Puerto Rico gov’t to pay $35M in back wages to corrections workers
Following an investigation by the U.S. Department of Labor’s Wage and Hour Division that found violations of the federal Fair Labor Standards Act’s overtime and record-keeping provisions, the commonwealth of Puerto Rico has agreed to pay more than $35 million in back wages and interest to 4,490 current and former employees of the territory’s Department of Corrections and Rehabilitation.
This is one of the largest settlements in the Wage and Hour Division’s history.
The agreement is a part of a consent judgment approved today by Judge Juan M. Pérez Giménez of the U.S. District Court for the Commonwealth of Puerto Rico. Officials representing the commonwealth and the Department of Corrections and Rehabilitation also have agreed to take significant steps to ensure future compliance with the law, including installing an electronic timekeeping system at its facilities, training supervisors in the use of the new system, hiring additional staff to reduce the need for overtime and adjusting daily tours of duty for guards.

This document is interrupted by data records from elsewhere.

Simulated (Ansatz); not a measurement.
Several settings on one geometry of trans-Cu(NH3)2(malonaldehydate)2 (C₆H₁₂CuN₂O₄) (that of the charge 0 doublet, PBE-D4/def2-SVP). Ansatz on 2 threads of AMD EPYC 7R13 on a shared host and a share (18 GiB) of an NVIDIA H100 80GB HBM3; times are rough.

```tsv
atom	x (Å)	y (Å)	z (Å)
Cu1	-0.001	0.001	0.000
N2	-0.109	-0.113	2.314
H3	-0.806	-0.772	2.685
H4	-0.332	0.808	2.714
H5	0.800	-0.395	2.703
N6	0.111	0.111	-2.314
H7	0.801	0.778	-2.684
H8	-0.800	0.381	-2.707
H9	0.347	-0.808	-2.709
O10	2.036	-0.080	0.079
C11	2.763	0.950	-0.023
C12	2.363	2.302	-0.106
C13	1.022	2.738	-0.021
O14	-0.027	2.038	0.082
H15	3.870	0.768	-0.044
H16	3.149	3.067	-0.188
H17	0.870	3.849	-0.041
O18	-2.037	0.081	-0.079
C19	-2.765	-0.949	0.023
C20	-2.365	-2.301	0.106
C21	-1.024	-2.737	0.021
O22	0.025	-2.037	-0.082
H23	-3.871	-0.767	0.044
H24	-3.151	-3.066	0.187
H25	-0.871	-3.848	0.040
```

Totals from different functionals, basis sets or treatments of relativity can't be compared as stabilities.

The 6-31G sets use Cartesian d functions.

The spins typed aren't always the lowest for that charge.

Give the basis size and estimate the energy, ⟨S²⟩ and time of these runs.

The commonwealth government already has restored more than $15 million in back wages due to employees for overtime hours worked since November 2011. The remaining back wages will be paid on an installment basis, and distributed to current and former employees as scheduled through 2016.
“We are pleased that the commonwealth of Puerto Rico has been our partner, through a long and arduous process, in correcting the improper payment of back wages,” said acting Secretary of Labor Seth D. Harris. “This agreement returns hard-earned wages to workers and underscores the U.S. Department of Labor’s commitment to ensuring that workers receive the wages they earn, as mandated by federal law.”
The FLSA requires that covered employees be paid at least the federal minimum wage of $7.25 for all hours worked, plus time and one-half their regular hourly rates, including commissions, bonuses and incentive pay, for hours worked beyond 40 per week. In general, “hours worked” includes all time an employee must be on duty, or on the employer’s premises or at any other prescribed place of work, from the beginning of the first principal work activity to the end of the last principal activity of the workday.
Additionally, the law requires that accurate records of employees’ wages, hours and other conditions of employment be maintained, the U.S. Labor Department said.
Under certain conditions, employees of state or local government agencies may receive compensatory time off, at a rate of not less than one and one-half hours for each overtime hour worked, instead of cash overtime pay. Law enforcement personnel may accrue or “bank” up to 480 hours of comp time.
In this case, the Department of Corrections and Rehabilitation regularly allowed employees’ comp time “banks” to greatly exceed 480 hours. The back wages found due for the employees are the cash amounts of unpaid comp time accrued in excess of the limit.
“The Labor Department has been working tirelessly with the commonwealth of Puerto Rico to reach this agreement,” said Mary Beth Maxwell, acting deputy administrator of the Wage and Hour Division. “I am very pleased that staff in our Caribbean region persevered, ensured these employees will be paid the back wages they are owed and brought this case to conclusion.”
“Thanks to this resolution, thousands of employees will see money put back into their pockets – and into their local economies,” she said.